No, it's not some imaginary nightmare you wake from panting in a cold sweat. It's the stark reality of the past three days. It's the unabated misery of a sweltering hovel in an relentless hot spell without so much as a fan. It's Holly Go-Lightly's pressure cooker gone ka-blow-ey all over her apartment just when she's trying to impress her attempt at domesticity upon Paul Varjack. It's the worst horror movie you've ever seen, one that seems so real you can't sleep at night for weeks afterward. It's...it's..it's the second half Detroit Tigers team of the past four seasons, playing out in HD before your bloodshot, shell-shocked eyeballs. I wish someone would sear my eyeballs with a chemical so caustic I never have to see the likes of this weekend again. I'd be better off.

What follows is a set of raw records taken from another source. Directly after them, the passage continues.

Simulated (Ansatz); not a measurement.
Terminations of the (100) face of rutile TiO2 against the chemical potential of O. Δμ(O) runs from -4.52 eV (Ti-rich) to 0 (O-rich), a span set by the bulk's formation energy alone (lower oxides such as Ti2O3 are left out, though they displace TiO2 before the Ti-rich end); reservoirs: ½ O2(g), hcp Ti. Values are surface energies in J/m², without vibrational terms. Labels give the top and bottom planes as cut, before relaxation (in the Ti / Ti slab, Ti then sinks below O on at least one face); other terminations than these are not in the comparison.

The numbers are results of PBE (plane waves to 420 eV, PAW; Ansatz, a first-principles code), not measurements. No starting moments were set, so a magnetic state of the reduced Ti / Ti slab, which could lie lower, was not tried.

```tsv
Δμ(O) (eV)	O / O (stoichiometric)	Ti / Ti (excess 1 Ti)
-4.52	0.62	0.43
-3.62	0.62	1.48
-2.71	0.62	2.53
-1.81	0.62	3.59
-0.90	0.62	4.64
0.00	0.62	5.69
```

I sincerely hope that someone in the Tigers clubhouse lost it after today's 7-2 finale. I don't care who it was. It could have been Scott Pickens for all I care. Someone better have been blowing steam out his ears in a fury so violent, the rest of the team was afraid to look him in the eye. I swear, if someone didn't scream themselves hoarse in a fit of rage, I will storm into Comerica Park tomorrow and do it myself.
To say our franchise was embarrassed this weekend would be an understatement I don't care to quantify. Stranding baserunners at a rate that would cause sandlot kids to crawl under the nearest rock has become an art form. Running the bases has apparently become a lost art, and throwing the ball is a skill too difficult to master for our crew. To quote manager Joe Riggins from Bull Durham "This... is a simple game. You throw the ball. You hit the ball. You catch the ball." We couldn't manage to perform those simple elements very well this past weekend, and it hurts. So badly. I want to cry, but I'm too stubborn, so I'm just going to go punch a hole in some drywall and call it good.